Running Touch: Walking on a Knife’s Edge
For producer and songwriter Running Touch, everything is about finding the middle ground
The first memory I have of Running Touch was some time ago, he only had a few songs out. Despite it not exactly being a new idea, I was intrigued by the choice to hide his face. Three years on and he’s exceeded every expectation, selling out tours and earning fans into the tens of thousands.
In that time he’s crafted an aesthetic world around this boundless character, always half obscured but always completely on point. It’s a symbiotic meeting of songcraft, design, and theatre, pulled together by somebody who appears as little more than a faceless puppet master. Maybe that’s what people are attracted to.
When he passed through Sydney during the latest tour, we sat down to chat. In person Running Touch was… well, I wouldn’t give that away. Let’s just say he’s much more willing to discuss his art than his identity.
HAPPY: I looked back and Happy interviewed you in September 2016, right when this whole thing was starting out. You said then that being anonymous drew a line in the sand between who the artist is and who you are, do you still feel that way?
RUNNING TOUCH: I think so. It probably matters less now than then, culturally and to me. To not think about it and not promote that I think about it is healthier and easier.
HAPPY: Do you think it made you more or less approachable?
RUNNING TOUCH: I don’t know, I’ve never really thought about it that way. Maybe, I guess so. Now, especially with image and approachability pushed down people’s throats, maybe it’s a good thing that wasn’t the case. But I feel like in Australia in the alternative scene, that’s never really a conscious thing.
HAPPY: Yeah, not to mention there’s an in-built unapproachability about musicians anyway.
RUNNING TOUCH: I think so.
HAPPY: Is there still a plan to do a big reveal eventually? Or have you given up on that idea?
RUNNING TOUCH: Even from the start, from 2016, we’ve definitely been big on letting things unravelling organically. Across the board, you know, holistically. There’s not too much forced effort going into anything and that definitely goes for the image and everything surrounding it.
HAPPY: One more thing before we move on from 2016. The early art really struck me as quite techno, that in turn made me realise that there’s a built-in degree of anonymity in a lot of the DJ/producer world. Do you think artists in that world, whether they mean to or not, are hiding in some way?
RUNNING TOUCH: Absolutely, for sure. If you reverse engineer a lot of musicians’ lives, I think a lot of the expression comes from not being able to express it to another person, so it comes out in lots of different branches and music becomes a prominent one. Then that almost assists where the music ends up and how it’s received, similar I guess to this anonymous project, it doesn’t matter so much who’s doing it, it’s about what it sounds like and what it represents.

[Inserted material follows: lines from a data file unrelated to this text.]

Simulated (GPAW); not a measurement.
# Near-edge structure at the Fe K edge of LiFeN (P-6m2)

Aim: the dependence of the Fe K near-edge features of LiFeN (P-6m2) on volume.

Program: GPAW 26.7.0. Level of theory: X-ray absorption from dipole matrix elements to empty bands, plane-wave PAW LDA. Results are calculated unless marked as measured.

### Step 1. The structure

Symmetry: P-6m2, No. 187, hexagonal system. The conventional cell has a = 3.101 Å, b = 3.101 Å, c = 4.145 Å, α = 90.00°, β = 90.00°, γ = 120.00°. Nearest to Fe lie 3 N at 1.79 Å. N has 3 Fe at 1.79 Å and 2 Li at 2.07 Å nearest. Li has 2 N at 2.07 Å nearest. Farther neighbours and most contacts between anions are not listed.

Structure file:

HAPPY: There’s this really interesting division for me between two things that people seem to be equally attracted to. There’s artists who are wholly themselves and then there’s artists who are completely different people as an act. I can’t put my finger on why the middle ground isn’t as attractive.
RUNNING TOUCH: That’s such an interesting point, I’ve never thought about it like that. I mean you’re totally right, and I suppose it’s almost as if so many people see someone else doing that, being wholly themselves like Billie Eilish or somebody, they think maybe it’s to do with marketing or something, then they go the completely opposite direction like a Marshmello or something. Where it doesn’t matter who they are. There’s no market share in the middle.
HAPPY: Don’t be boring, I guess.
RUNNING TOUCH: Don’t be boring.
HAPPY: Do you have a background in design at all?
RUNNING TOUCH: No, it’s all self-taught. I mean I love design, but nothing official, no.
HAPPY: Is there somebody you bounce everything off, or more of an internal curation?
RUNNING TOUCH: Yeah, a bit of both. I have a lot of friends in design, and I mean I did design in high school but that doesn’t count. I work very closely with a guy called Travis Kane, he’s kind of my point of contact so we go back and forth with each other, and between me and him that’s how the design happens. All the first point social stuff like video, posts in general, that’s generally all me though. And Shevin, who’s right behind us.
HAPPY: You’ve just done your first overseas dates. What has taking it overseas taught you about the project?
RUNNING TOUCH: I think it’s just given me a really good sense of urgency about music in general, and it’s made me a lot more ambitious. It really gives you a lens that you cannot replicate here, there are first hand influences that you watch on Youtube or whatever, but you really collect yourself when you go over there. So just the ambition, I guess.
HAPPY: Some pressure?
RUNNING TOUCH: Yes, in a good way though.
HAPPY: Performing to a crowd of strangers overseas, it doesn’t really matter if you’re someone who hides your face.
RUNNING TOUCH: Totally.
HAPPY: Did you enjoy being in that space, on a level playing field?
RUNNING TOUCH: For sure, I think for the first time, well when you go anywhere for the first time, you get to project the self you’ve constructed, you get to make a first impression again which is amazing. I feel like the first time you’re over there you’re kind of the underdog again, you don’t have any expectations, whereas here if you don’t sell out a tour and you’re from Australia, it probably looks industry-wise not fantastic. Whereas over there if you’re an underdog, it doesn’t really matter what you do. Honestly, it’s your first tour and you just do everything in your power to make it good, to make it everything it can be. And there’s nothing beyond that.
HAPPY: Now are these two 2019 singles leading up to an EP or an album? You strike me as someone with a plan.
RUNNING TOUCH: Yeah, I think we’re gonna run singles for as long as it feels natural to run singles. That was a similar case to what led up to the decision to do an album. And I’m not too sure exactly when the album will happen, but I know that at the moment I’m just shadow riding it.
HAPPY: You seem very tuned in to momentum.
RUNNING TOUCH: Yeah, I guess. I’m really lucky to have the hands-on team I have and to get the advice I get, so that’s a big part of it.
HAPPY: Do you see the Running Touch project working in distinct phases? Or does that play-it-by-ear idea extend through?
RUNNING TOUCH: I think both, and I think that’s a lot of where good decisions come from. Like the anonymity thing before, you want to find that balance. You said there were those two contrasting things, the approachability thing, you want to find that middle ground with everything. You want things to be serendipitous, but you want things to be concise. Then you make those executive decisions so you gotta find somewhere where you’re in the middle, so I think that’s where maybe I’m on one end of the spectrum, then management and everyone else is on the other, and you kind of compromise.